This sermon was preached by Justin Moore, at Peace Hill Christian Fellowship, on December 2nd, 2012. To listen to the audio, just click on this link – Is.64:1-9.
Advent begins not with cheer, but with a cry for help. It is a season of remembering Israel’s waiting (which was answered in Jesus’ arrival, in Bethlehem) and heightening our own anticipation for that day when God’s promises, given through the prophets, will be finally fulfilled, and the world will be a place not of conflict and lack but of peace and wholeness. So Advent is about expectant waiting. In Advent we admit that we, and our world, are adrift, and that only God’s action—begun in Christ’s first coming, to be completed at Christ’s second coming—can save us from ourselves.
In this passage from Isaiah, the people of Israel—who have barely survived foreign conquest and exile and the loss of everything they thought was permanent—beg God to show up, in a world that seems like a Godless mess (vv. 1-2). They cry out to him, asking him to prove himself to be the same God they heard about in their ancestors’ stories: in old times, you did unexpected things to help our ancestors…please do them again for us!
But very soon, as they are reminded of God’s justice and holiness, they admit that they, too, stand guilty of Godless ways. Their sins have made shriveled them up; they don’t care much about seeking God; and even the good that they do is bloody and polluted. Can they be saved? Or will God give up on them?
They can only rely on God’s merciful relationship with them…so they begin to speak not only of his powerful, landscape-smashing deeds in the past, but also of his committed love for those he has created: You are our Father…you are the potter, and we are the clay; we are the ones you are crafting. Look on us. So this lament, which started out with “Why won’t you show up in righteous fury, to blast those wicked people over there?” ends with “Please show up in mercy, to shape us into the people we ought to be.”

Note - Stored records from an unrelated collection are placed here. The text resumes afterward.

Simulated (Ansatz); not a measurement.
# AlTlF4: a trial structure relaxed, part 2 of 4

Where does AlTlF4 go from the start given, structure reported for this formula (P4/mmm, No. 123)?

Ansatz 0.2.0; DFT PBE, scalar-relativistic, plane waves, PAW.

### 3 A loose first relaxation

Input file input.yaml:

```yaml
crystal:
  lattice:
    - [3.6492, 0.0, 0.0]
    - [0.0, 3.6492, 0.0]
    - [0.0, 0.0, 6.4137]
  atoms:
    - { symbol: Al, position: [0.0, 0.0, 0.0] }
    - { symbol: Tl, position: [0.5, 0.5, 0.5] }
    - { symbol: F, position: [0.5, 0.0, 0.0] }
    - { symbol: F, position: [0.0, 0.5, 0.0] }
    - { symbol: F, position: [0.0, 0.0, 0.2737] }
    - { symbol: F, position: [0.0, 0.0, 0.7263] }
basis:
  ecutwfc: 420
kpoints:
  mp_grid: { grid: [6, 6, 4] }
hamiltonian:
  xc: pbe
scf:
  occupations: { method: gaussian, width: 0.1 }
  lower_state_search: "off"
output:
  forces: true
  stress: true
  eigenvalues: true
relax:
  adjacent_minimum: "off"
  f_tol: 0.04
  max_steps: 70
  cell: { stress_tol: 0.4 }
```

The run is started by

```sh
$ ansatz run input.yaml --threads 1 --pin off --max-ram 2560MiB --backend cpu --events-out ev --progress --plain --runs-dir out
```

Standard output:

Advent begins, then, by lamenting God’s seeming distance from our lives and our pain. It gives us language to say, honestly, something that may have been running through our minds already. Perhaps you have said it yourself: we stand at the bedsides of friends and family who are sick, or in pain, or dying…we listen helplessly on the phone as we hear of yet another good life crushed and twisted by tragedy or cruelty…we shake our heads as promising young people go off-course; we open the newspaper or the internet browser only to read another story of genocide, injustice, and greed…and, in the brief instant before we numb ourselves with some distraction (and December is a very, very easy time in which to find such distractions) we say, or think, “God…where ARE you?! Why don’t you rip open the one-thing-after-another that our days are muffled and smothered in, and end all this mess!?” Or maybe we’ve gotten too cynical to pray even that much, and our hurt only gives God a sideways glance: “If you’re there, this is your fault, but I don’t think enough of you (or trust you enough) to ask for help.” Advent texts, like this one, give words to the lack we feel.
But like the people who first prayed this prayer—if we are honest about ourselves and about who God is—we quickly realize that it’s not just “those problems” or “those people” out there who need setting right. We are part of the problem. We have become frail and unrooted from the life-source we need, like withered leaves blown away by the wind (v. 6b). We’ve stopped looking for God or asking how we can show his holy love to the world (v. 7). Even our good deeds, which we use as a fancy costume to make everyone think we’re OK, turn out to be filthy and bloodstained. If God does show up, then, to smash wickedness, we’re not going to escape unscathed.
How, then, do we lament in hope? By calling out to God, not merely as avenger, but as our Father, the one who made us and is still shaping us like a potter shapes wet clay—beginning with a lump of mud, and shaping it into something beautiful. We admit that we are not what we should be or could be, and we ask God to “look on us” (v. 9) with a grace-full gaze.
We know now what the prophets didn’t know that God did “tear open the heavens and come down,” but not in a way that made the mountains shake. He came in a surprising, quiet way, to share in the sorrows of this cruel world, to end the threat of ultimate judgment we lived under, and to heal the pollution of our hearts.
This morning, we begin the season of Advent by lamenting, honestly, the sorry state of our world and of our lives. We remember God’s loving care, which he demonstrated 2000 years ago by showing up with mercy instead of judgment, and which he continues to demonstrate in his moment-by-moment remaking of our lives. We eat Christ’s meal, which is both a tangible reminder of God’s merciful love and a nourishment that helps us to act out that love in the ruined places of our world. And we sharpen our anticipation for the day when God’s healing will extend “as far as the curse is found,” and the world will experience God’s good future.